"'I teach you the way of salvation; I show you the road to heaven.'
"'Nay, nay,' said the lad; 'dunnot yo' pretend to teach me th' road to heaven, and doesn't know th' road to Bow'ton.'"
Certain shrewd remarks are sometimes made which imply a good deal more than they express. The following will illustrate what I mean. As justifying the regrettable fact that men who have risen from the ranks, and, having attained to opulence, are often found to change their politics, we have heard a "Radical" defined as "a Tory beawt brass." This is akin to John Stuart Mill's specious saying, that some men were Radicals because they were not Lords.
Alluding to the recent death of a person of wealth whose character was not of the best, a Lancashire man remarked:
"Well, if he took his brass wi' him, it's melted by this time!"

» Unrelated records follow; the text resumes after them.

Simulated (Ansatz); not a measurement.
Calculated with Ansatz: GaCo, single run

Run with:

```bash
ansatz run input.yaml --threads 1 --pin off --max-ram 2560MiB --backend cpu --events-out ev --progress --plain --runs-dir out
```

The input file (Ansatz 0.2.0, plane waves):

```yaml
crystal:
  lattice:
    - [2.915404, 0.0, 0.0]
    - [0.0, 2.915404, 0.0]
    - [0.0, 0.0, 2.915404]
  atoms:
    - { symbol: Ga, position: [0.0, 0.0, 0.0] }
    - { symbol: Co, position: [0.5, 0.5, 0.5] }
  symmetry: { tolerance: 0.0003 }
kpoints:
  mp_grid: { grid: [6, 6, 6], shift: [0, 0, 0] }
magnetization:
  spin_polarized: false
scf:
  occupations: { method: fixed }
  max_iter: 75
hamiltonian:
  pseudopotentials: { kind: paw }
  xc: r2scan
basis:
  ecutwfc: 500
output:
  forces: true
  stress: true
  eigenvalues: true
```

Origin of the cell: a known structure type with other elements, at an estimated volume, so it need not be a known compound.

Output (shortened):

Waugh used to tell the story of a man having run to catch a train, and was just in time to see it leaving the railway station, puff, puff, puff. He stood looking at it for a second or two, and then gave vent to his injured feelings by exclaiming: "Go on, tha greyt puffin' foo, go on! aw con wait!"
The girl at the Christmas Soirée was pressed to take some preserves to her tea and bread and butter: "No, thank yo'," she responded, "aw works wheer they maks it."[6]
[6] "The image-maker does not worship Buddha; he knows too much about the idol."—Chinese saying.